So very slow process in some cases, always frustrating. But it’s a really good opportunity for you to prove your methodology and get a bit of a rubber stamp on the work that you’re doing because, frankly, without an inquiry from time to time, it’s very much opinion based and lots of experience. But it’s nice to get that scrutiny from HMRC. From time to time…
Matt: 22:19 Yeah, I get that. So say we’ve been making claims for a number of years, we’ve got this a bit of a worry but you have to go through R&D and actually HMRC agree that’s R&D. Yeah, that’s quite a relief, isn’t it?
Joe: 22:32 You can look at any other area of tax. You look at VAT CT… VAT inquiries attempt penny, everyone. I mean, everyone gets a VAT inquiry in their life, don’t they? And there’s no reason that R&D shouldn’t be the same. And in fact, if you look at other schemes globally, they’re much more frequent. So, meaning in Canada, you submit your claim and you wait for your inquiry. In America it happens, but they do much the same. Lots of US for R&D advisory firms have a huge team of litigators to deal with inquiries, specifically.
Matt: 23:07 So, the takeaway point there is: we think that inquiries have continued to increase and actually it’s not a bad thing.
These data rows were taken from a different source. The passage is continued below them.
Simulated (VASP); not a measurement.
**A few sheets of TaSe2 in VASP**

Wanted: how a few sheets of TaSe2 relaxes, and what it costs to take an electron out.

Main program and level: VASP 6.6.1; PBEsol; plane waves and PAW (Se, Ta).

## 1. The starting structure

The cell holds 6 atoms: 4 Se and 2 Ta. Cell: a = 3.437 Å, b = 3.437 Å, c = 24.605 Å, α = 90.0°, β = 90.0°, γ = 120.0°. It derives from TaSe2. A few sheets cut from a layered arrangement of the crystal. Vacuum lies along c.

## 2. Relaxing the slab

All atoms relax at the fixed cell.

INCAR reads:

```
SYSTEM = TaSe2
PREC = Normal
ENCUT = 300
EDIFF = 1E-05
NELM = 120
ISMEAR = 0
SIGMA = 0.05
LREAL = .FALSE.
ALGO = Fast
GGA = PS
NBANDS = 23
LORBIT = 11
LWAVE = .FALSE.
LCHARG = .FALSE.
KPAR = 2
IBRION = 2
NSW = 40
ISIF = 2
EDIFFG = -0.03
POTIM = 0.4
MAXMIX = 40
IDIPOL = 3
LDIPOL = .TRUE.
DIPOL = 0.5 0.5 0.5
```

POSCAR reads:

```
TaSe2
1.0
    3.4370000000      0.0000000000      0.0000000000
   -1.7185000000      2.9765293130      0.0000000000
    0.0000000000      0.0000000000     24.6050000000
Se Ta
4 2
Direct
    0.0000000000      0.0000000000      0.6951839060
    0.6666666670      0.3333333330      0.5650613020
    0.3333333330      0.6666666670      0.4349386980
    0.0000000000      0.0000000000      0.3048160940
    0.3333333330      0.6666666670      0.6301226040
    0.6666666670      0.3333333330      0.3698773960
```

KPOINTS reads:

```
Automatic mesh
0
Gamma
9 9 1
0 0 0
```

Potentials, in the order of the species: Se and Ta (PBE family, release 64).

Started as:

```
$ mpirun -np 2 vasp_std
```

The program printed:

Joe: 23:14 They are here to stay and look, when the knowledge within the industry on both client side and advisor side is of a sufficient level that fraud is reduced, errors are reduced. They will be able to loosen the reins, the inquiries will feel less intensive because there’ll be less frequent, there’ll be a higher barrier to entry and a deeper understanding across the industry. So inquiries are here to stay, they may as well intensify for that in the short term, but the future will be protected because of inquiries.
Matt: 23:48 And timescales for resolving an inquiry. Can they vary? What are your experiences?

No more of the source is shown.